Moran: Negotiating with Dictators is a Bad Idea
WASHINGTON, D.C. – U.S. Senators Jerry Moran, the author of S. Con. Res. 7 – the bipartisan resolution which makes clear a United Nations Arms Trade Treaty (ATT) that undermines Constitutional freedoms of American gun owners will not be ratified by the Senate – released the following statements today on Iran, North Korea and Syria blocking the U.N. ATT last night.
“I have said all along that negotiating the ATT with dictatorships was a bad idea. Last night, Iran, Syria, and North Korea made clear they have no intention of abiding by any such treaty. Therefore, any ATT would only serve to constrain law-abiding democracies like the U.S.,” Sen. Moran said. “The most recent collapse of ATT negotiations should serve as a wake-up call to the world’s democracies of the inherent flaws in the U.N. treaty process that puts us on level ground with dictatorships who abuse human rights and arms terrorists.”
“In the coming weeks, I anticipate ATT supporters will seek new avenues for treaty adoption, such as the U.N. General Assembly,” Sen. Moran continued. “Given the apparent support of the Obama Administration for the ATT, members of the U.S. Senate must continue to make clear that any treaty that violates our Second Amendment freedoms will be an absolute nonstarter for ratification.”
S. Con. Res. 7 is co-sponsored by a bipartisan group of 34 Senators and outlines specific criteria that must be met for a U.N. ATT to be ratified by the U.S. Senate and recognized as customary international law. The companion resolution was introduced in the U.S. House of Representatives by Rep. Mike Kelly (R-PA).Last July, the U.N. Conference on the ATT dissolved without a consensus treaty text. This was in part thanks to the U.S. delegation asking for additional time after receiving a letter from Sen. Moran and 50 of his Senate colleagues expressing intent to oppose ratification of any treaty that infringes upon our Second Amendment freedoms. On November 7, 2012, the day after President Obama’s reelection, his administration announced its intent to reengage in treaty negotiations which will begin Monday.

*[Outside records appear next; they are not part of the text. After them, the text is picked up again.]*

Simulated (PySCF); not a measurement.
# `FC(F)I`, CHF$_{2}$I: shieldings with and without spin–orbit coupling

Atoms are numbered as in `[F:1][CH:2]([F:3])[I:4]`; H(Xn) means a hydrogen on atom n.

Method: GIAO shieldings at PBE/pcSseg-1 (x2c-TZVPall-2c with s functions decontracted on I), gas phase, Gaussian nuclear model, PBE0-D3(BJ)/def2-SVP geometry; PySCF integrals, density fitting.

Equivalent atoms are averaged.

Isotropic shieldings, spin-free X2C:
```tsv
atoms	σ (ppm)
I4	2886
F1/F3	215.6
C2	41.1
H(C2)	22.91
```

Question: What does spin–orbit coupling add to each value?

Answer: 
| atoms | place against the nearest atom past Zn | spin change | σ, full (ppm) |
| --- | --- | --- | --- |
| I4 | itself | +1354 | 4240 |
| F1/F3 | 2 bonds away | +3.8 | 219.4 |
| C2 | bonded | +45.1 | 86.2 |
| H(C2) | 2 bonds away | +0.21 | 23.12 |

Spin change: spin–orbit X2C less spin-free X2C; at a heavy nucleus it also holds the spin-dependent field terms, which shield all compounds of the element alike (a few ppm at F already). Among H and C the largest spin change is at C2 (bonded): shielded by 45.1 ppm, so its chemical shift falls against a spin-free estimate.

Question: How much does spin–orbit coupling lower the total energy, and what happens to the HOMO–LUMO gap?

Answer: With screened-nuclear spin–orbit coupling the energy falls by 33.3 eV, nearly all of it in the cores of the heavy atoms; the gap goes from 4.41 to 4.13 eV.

“The NRA is the voice of over 4.5 million members and represents tens of millions of other gun owners who are concerned about preserving their Second Amendment rights. We have always been clear that any treaty which does not expressly exclude civilian firearms ownership from its scope will be met with the NRA’s greatest force of opposition,” said Chris W. Cox, executive director for the NRA’s Institute for Legislative Action. “We thank Senator Moran for his leadership, and look forward to working with him and his colleagues to defend the fundamental Second Amendment freedoms of all Americans.”